Rescue crews lifted the fuselage of the crashed AirAsia plane using inflated lifting bags on Saturday before bad weather and strong currents caused it to sink back to the ocean floor.

"It briefly moved, but because of the strong currents the straps were detached from the fuselage, search operation chief Suryadi Supriyadi said.

The operation to bring the main section of the plane to the surface would continue on Sunday, he added.

Supriyadi also said four bodies had been recovered from the wreckage Saturday, bringing the confirmed death toll of flight QZ5801 to 69.

Trying weather conditions over the past week have prevented rescuers reaching the fuselage of the Airbus A320-200, which crashed into the Java Sea last month.

On Friday, a mass of wires and seats floating within the fuselage prevented searchers from entering to find more bodies.

"The divers said it was dark inside, the seats were floating about and the wires were like a tangled yarn," Supriyadi said.

He added that the cockpit was located about 500 meters (546 yards) from the fuselage at a depth of about 30 meters and the bodies of the flight's pilot and co-pilot may be inside.

"Divers would evacuate (them) if they are there," he said.

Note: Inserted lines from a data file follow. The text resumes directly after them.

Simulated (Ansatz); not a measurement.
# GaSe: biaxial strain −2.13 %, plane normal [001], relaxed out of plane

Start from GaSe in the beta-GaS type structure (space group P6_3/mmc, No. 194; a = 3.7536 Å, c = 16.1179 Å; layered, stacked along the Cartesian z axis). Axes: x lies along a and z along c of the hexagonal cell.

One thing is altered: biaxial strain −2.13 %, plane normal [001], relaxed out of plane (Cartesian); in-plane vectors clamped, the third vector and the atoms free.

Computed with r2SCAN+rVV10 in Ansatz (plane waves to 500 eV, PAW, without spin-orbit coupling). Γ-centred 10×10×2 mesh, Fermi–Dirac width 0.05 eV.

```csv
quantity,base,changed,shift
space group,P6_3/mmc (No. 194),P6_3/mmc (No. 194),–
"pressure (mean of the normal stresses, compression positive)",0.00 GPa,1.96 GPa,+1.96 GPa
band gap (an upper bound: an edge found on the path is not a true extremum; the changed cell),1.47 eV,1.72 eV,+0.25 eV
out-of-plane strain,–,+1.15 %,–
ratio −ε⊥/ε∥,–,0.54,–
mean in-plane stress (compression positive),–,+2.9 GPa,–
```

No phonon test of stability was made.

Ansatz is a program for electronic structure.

Rescuers hope once the main section was raised, it will be easier to inspect the inside of the main body and retrieve more bodies, he added.

The flight's black boxes, the cockpit voice recorder and flight data recorder, were retrieved last week. Investigators are analyzing them for clues as to what caused the plane to crash on December 28 with 162 people on board while flying between Surabaya, Indonesia's second largest city, to Singapore.

The head of Indonesia's National Transportation Safety Committee, Tatang Kurniadi, has ruled out sabotage and said a preliminary report about the accident is expected to be submitted to the International Civil Aviation Organization next week.

A full report of what happened on December 28 could take up to a year, Kurniadi said.